Expressing Sense of House Relating to Tariff-Rate Quotas for Raw Refined Sugar

Floor Speech

Date: Oct. 11, 2013
Location: Washington, DC


Mr. KILDEE. I thank the ranking member, and thank you for your leadership on this issue.

Madam Speaker, I rise in opposition to this resolution. Again, it is nothing but an attack on thousands of family farms in this country and in my district.

If it were the sense of Congress that it was right to end the successful sugar program, the House would have done that last June. Instead, we did the opposite. We defeated this same attack, clearly indicating that this program should be preserved.

The district that I represent is home to Michigan Sugar. And I hear these references--I heard them on the floor earlier, and I just saw it again--to Big Sugar. These are family farms that have banded together in cooperatives. You can call that Big Sugar if you want. It is a term I suppose that is intended to elicit certain thoughts about who these farmers are. That is a shame. These are family farmers who work hard every day and are forced to be in competition with multinational corporations.

We talk about the price of sugar. The price of sugar in a candy bar in 1985, there was 3 cents of sugar in that candy bar and it cost 35 cents. Today, that same candy bar is $1.39, and there is 3 cents of sugar in that candy bar.

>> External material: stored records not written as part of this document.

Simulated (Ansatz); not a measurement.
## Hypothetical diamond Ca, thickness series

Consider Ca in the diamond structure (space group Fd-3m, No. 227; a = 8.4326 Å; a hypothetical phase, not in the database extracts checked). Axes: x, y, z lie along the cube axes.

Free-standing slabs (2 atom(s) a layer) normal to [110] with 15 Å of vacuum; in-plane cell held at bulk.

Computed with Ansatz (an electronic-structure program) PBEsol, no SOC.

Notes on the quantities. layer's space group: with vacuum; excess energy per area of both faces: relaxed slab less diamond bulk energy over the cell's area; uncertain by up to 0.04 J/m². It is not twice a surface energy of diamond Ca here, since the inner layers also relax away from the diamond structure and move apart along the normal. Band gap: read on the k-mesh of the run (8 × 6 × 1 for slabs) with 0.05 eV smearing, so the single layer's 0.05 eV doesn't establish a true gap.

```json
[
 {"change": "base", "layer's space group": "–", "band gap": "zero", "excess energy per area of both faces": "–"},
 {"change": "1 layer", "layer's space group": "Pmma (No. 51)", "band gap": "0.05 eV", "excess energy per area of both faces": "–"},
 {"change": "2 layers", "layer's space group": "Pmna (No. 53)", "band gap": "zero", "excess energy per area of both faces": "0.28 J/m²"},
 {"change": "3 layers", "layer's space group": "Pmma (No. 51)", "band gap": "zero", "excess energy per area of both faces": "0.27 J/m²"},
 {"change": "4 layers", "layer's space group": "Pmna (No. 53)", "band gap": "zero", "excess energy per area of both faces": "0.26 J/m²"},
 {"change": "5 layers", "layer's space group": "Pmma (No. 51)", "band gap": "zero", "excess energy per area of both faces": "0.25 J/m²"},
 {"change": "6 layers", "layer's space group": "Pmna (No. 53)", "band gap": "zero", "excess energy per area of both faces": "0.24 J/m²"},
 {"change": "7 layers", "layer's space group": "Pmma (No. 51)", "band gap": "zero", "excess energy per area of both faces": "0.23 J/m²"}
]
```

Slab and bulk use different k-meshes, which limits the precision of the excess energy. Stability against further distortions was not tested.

Let's deal with the facts here. This is a struggle between companies that want to marginally increase their profit because not enough profits are going to these companies. They are among the highest, most profitable companies in the country, and they should be. That is good. But when is enough enough? Why is it that the family farmers are always the ones that are asked to give more, to potentially risk their livelihood, generations of livelihood?

This is wrong. It was wrong when we defeated it in June, and it is wrong again today.